Skip to content

Current Serving Status

This page is the authoritative source of truth for what the inference API does today.


Component status

Component Status Notes
POST /predict (sync, Celery ml queue, 30s timeout) ✅ Implemented Returns probabilities
GET /predict/{match_id} (lookup from batch parquet) ✅ Implemented Batch result retrieval
POST /predict/async/ (async Celery job) ✅ Implemented Returns task_id
GET /monitoring/task_status/{task_id} (poll result) ✅ Implemented Status + result polling
GET /predict/model/info (MLflow registry metadata) ✅ Implemented Shows loaded model version
GET /healthcheck/ (liveness — single health probe) ✅ Implemented K8s liveness probe; no separate readiness endpoint
GET /metrics (Prometheus) ✅ Implemented 8 counters/histograms/gauges
Pydantic request validation ✅ Implemented src/app/schemas/predict.py
Model lazy-loading from MLflow registry ✅ Implemented Once per Celery worker process
Streamlit UI (match list + predictions + polling) ✅ Implemented src/ui/
HTTP batch endpoint (POST /predict/batch) 📋 Planned Batch parquet exists; no HTTP endpoint
Grafana dashboard for API metrics 📋 Planned Prometheus collecting; dashboards not yet deployed
Docker image ✅ Built Multi-stage build
Kubernetes deployment + HPA ✅ Deployed 2 API pods, 2 Celery workers
Helm chart ✅ Complete Parameterized values

Inference flow (sync path)

User → POST /predict
    Pydantic validation
    Celery task enqueued (ml queue)
    Worker: load model from MLflow registry (lazy, cached per worker)
    Worker: compute features → model.predict_proba()
    Task result returned via Celery result backend
    FastAPI returns JSON response (≤ 30s timeout)

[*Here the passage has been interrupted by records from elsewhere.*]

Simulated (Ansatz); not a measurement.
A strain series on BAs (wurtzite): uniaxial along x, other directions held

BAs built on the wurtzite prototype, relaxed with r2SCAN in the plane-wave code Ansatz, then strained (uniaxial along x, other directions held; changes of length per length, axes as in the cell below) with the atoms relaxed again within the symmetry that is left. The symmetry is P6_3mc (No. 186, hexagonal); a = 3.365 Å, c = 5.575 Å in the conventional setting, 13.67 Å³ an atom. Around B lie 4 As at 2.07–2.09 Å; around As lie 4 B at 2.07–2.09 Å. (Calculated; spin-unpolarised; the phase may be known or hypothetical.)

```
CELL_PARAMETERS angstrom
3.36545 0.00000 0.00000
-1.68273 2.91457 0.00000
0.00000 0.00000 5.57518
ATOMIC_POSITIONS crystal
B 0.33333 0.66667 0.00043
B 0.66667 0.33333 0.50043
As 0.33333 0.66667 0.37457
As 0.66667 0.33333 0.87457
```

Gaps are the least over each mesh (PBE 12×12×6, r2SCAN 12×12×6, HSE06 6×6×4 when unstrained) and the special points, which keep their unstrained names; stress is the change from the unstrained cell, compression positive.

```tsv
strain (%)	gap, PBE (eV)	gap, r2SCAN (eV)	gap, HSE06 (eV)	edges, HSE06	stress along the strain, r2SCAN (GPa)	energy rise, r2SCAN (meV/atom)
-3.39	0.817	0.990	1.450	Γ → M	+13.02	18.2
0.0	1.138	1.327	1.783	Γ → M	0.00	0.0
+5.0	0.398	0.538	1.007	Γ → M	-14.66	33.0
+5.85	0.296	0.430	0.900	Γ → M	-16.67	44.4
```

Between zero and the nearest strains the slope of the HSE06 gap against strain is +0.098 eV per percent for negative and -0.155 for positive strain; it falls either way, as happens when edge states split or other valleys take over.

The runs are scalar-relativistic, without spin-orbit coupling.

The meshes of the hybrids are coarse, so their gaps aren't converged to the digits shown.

Inference flow (async path)

User → POST /predict/async/  →  {"task_id": "abc-123", "status": "queued"}
User → GET /monitoring/task_status/abc-123  →  {"status": "pending"}
                                            ↓ (after completion)
User → GET /monitoring/task_status/abc-123  →  {"status": "success", "result": {...}}

Known limitations

  • HTTP batch endpoint not yet exposed — batch inference runs via DVC pipeline only.
  • RabbitMQ is single-broker (no clustering); task backlog possible under sustained load.
  • Model promotion from Staging to Production requires manual approval.
  • Evidently drift detection not yet integrated — model degradation detected by monitoring metrics only.

SLO targets (informal)

SLO Target Status
Sync p50 latency ≤ 50ms Not formally measured
Sync p99 latency ≤ 200ms Not formally measured
Service availability (30d) ≥ 99% Not formally tracked

Load test baseline available via tests/load/locustfile.py.